In this final issue, we offer interesting ways to connect with our records on a variety of topics. You can view our recent virtual conference on government films or explore our featured exhibit on scientist-explorer Ferdinand V. Hayden’s influential role in The First National Park: Yellowstone and the Hayden Survey. Please continue to practice social distancing and stay safe. We hope to see you in person soon at one of our facilities, and remember that you can always find more information about our programs—both in-person and virtual—on our Calendar of Events.
Citizen Archivist Missions
Help us transcribe this large series of index cards for awards that include the Purple Heart, Air Medal Decoration, Commendation Medal, Distinguished Service Cross, and Distinguished Flying Cross. Information included consists of name, service number, rank, general order number, order date and issuing organization, award type, date awarded, and more.
There are many index cards within each file unit; find a card without a blue tag and get started transcribing!
Research Family History
Solid genealogical research requires using information found in one record as hints to help locate other records about the same person or family unit. Census records provide valuable clues that can assist researchers in locating immigration and naturalization records. Learn more in this History Hub blog post, and find even more census-related blog posts here.
From the Catalog
Photographs of Activities, Facilities, and Personalities, 1939–1967, Records of the U.S. Coast Guard. National Archives Identifier 513164
This series consists of photographs documenting the history of the Coast Guard and its predecessor agencies. The major subject of the collection is World War II combat in the Atlantic and Pacific, including some famous views of the Normandy invasion. Other general subjects are aids to navigation, training, lifesaving and rescue operations; aviation; ice patrols; and, most numerously, ships and boats.
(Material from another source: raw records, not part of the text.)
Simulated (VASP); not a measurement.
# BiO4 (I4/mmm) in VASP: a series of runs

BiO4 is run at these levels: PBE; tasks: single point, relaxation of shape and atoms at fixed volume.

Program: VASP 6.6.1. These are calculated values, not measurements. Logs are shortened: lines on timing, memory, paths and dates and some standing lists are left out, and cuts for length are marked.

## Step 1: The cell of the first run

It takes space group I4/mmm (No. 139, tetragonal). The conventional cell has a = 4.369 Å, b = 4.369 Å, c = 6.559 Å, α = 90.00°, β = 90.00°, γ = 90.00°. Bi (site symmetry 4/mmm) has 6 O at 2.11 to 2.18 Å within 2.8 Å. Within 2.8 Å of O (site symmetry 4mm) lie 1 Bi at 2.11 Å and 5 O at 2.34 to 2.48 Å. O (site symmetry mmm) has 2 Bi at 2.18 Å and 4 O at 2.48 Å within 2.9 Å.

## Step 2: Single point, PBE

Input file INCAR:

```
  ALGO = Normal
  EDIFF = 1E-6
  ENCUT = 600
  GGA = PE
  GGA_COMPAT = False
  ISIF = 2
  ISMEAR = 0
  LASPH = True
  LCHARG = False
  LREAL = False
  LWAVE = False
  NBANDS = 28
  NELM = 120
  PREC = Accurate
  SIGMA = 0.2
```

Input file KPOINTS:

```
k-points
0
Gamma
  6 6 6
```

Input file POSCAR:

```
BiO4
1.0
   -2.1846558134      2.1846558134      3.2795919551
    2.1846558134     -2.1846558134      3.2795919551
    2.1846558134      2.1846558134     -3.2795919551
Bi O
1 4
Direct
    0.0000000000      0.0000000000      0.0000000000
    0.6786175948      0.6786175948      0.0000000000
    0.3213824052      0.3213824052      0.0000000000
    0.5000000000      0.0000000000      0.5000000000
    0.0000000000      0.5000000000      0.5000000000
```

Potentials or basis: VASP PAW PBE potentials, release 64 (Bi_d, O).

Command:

Image: Group of SPAR Surfmen pulling a boat over the sand. National Archives Identifier 205582531
Question of the Week
“My mother was a war bride from Italy. Where can I find her arrival records?”
See the answer to our Question of the Week on History Hub, our crowdsourced platform for history and genealogical research where anyone can ask questions and get answers from archivists and other community members.
Stop by the History Hub and check out more questions about a variety of subjects. Register and get started on History Hub.
National parks are one of the country’s most popular vacation destinations, but how were they created? Congress has the power to establish national parks, but it took some convincing to create our first national park nearly 150 years ago.
After leading an expedition that documented the natural splendor of Yellowstone in 1871, scientist-explorer Ferdinand V. Hayden traveled 2,000 miles to Washington, DC, to press legislators to preserve the region. Visit the Featured Document exhibit to learn more about Hayden’s influential role in The First National Park: Yellowstone and the Hayden Survey.
If you know a student or teacher getting an early start on next year's National History Day competition, share our DocsTeach National History Day page!
Access this newly updated page with hundreds of primary sources and teaching activities related to the 2022 theme, "Debate & Diplomacy in History: Successes, Failures, Consequences."
From August 2019, here is journalist Douglas Waller speaking on his book Lincoln's Spies: Their Secret War to Save a Nation, a riveting account of the secret battles waged by four Union secret agents to save a nation.
NARA recently partnered with the University of Maryland’s Cinema and Media Studies Program to present "Films of State: Moving Images Made by Governments," a virtual conference highlighting current scholarship on the topic of government films and filmmaking.
The conference sessions are now available for viewing on the National Archives YouTube Channel. Learn more by reading this blog post.
MoPix Video Selection
"Within this Decade: America in Space—1969" traces the principal accomplishments of the National Aeronautics and Space Administration (NASA) from 1959 until the eve of the first lunar landing in July 1969. See more NASA films in this playlist, and read more about other NASA films and images in the Unwritten Record blog.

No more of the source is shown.